The question of the creation of textbooks that would be appropriate for use in ḥadarim seems to be alluded to in the earlier note in Likkutei Halakhot on Sotah on R. Abbahu’s explanation to R. Eliezer’s prohibition that “once wisdom enters into an individual, cunning enters with it.” The Ḥafetz Ḥayyim writes:

According to this, one should be even more careful not to teach boys and girls flippant writings and romances, which consume their heart and soul. One who reads them regularly is in the category of one who reads external books, who was treated with great severity by our sages, as is in the beginning of Helek (Sanhedrin 90). It makes no difference wheteher they are published in the Holy Tongue or the vernacular. See S. A. Orah Ḥayyim.307:16, and in the Mishnah Berurah ad loc.[38]

While attention in recent years has been focused on the footnote on Torah education for women, the Ḥafetz Ḥayyim’s previous footnote on the education of boys and girls appears to have been entirely neglected. Why would a halakhic authority like the Ḥafetz Ḥayyim be concerned with teaching Orthodox Jewish boys and girls “flippant writings and romances”, i.e., literature written by Poles or by Jewish maskilim? Yet his concern makes sense in the context of the new Polish government’s requirement that general studies be included within the curriculum of the ḥadarim, and also in the context of Orthodox parents sending their children to non-Orthodox Jewish schools, like the Tarbut and Yiddishist schools. Even though the Ḥafetz Ḥayyim acquiesced to the limited introduction of secular subjects in the ḥadarim, we see from this note and the passage below that he insisted that only appropriate books be read by children. That was also the line taken by Agudat Yisrael in its attempts to control the growing popular youth literature, both in lending libraries youth, and in curricular materials for the ḥadarim and the Bais Yaakov schools under its auspices.[39]

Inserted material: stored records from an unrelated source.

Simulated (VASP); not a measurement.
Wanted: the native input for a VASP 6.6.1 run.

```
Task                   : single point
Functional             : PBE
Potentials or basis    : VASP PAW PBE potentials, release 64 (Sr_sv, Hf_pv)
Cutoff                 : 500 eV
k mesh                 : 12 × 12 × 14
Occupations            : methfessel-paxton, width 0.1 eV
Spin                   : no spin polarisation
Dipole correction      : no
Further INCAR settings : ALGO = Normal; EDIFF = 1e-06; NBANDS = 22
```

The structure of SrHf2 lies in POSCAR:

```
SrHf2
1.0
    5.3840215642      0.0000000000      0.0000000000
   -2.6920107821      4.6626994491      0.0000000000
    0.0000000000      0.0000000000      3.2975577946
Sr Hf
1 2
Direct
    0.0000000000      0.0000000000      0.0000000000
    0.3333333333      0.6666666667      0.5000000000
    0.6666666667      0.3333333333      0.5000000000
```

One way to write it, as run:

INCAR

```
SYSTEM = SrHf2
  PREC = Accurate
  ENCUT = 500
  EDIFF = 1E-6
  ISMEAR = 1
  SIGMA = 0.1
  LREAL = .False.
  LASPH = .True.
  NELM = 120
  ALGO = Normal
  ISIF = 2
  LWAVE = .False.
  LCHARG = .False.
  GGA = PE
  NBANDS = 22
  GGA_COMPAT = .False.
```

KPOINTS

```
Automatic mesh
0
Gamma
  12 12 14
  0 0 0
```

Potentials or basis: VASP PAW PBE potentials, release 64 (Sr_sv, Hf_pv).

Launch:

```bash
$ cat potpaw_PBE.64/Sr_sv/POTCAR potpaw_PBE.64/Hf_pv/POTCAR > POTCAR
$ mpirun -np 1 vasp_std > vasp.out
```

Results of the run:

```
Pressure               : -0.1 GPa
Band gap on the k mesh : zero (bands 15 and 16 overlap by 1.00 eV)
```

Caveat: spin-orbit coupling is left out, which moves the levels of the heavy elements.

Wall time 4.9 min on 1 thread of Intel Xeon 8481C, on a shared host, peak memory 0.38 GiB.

In short, underlying both footnotes referring to contemporary matters in the Likutei Halakhot on Sotah are not the challenges of “modernity” in general, but rather the specific challenges facing the Polish Orthodox leadership in the interwar period brought about by the weakening of traditional authority, geographical dislocation, the introduction of universal primary education in the Second Polish Republic, and the attraction of Bundism, Zionism, and Socialism to the youth. Although the weakening of traditional authority, and the phenomena of Orthodox women attending Polish schools predated by decades World War I, the situation after the war threatened the very future of Torah Judaism in the eyes of the Orthodox establishment.

Part III. Other Statements of the Ḥafetz Ḥayyim on Torah Education for Women

In the waning years of his life, the Ḥafetz Ḥayyim returned several times to the question of Torah education for girls. Thus we read in his 1930 “Admonition to Kelal Yisrael”:

There is another principle that every talmid hakham in every town needs to enact, namely, to see to it that there is a kosher ḥeder in which our little sons (and also our little daughters) will be provided a kosher education in the way of the Torah, and not in schools that are full of heresy and sectarianism, which are completely bereft of teaching our holy Torah….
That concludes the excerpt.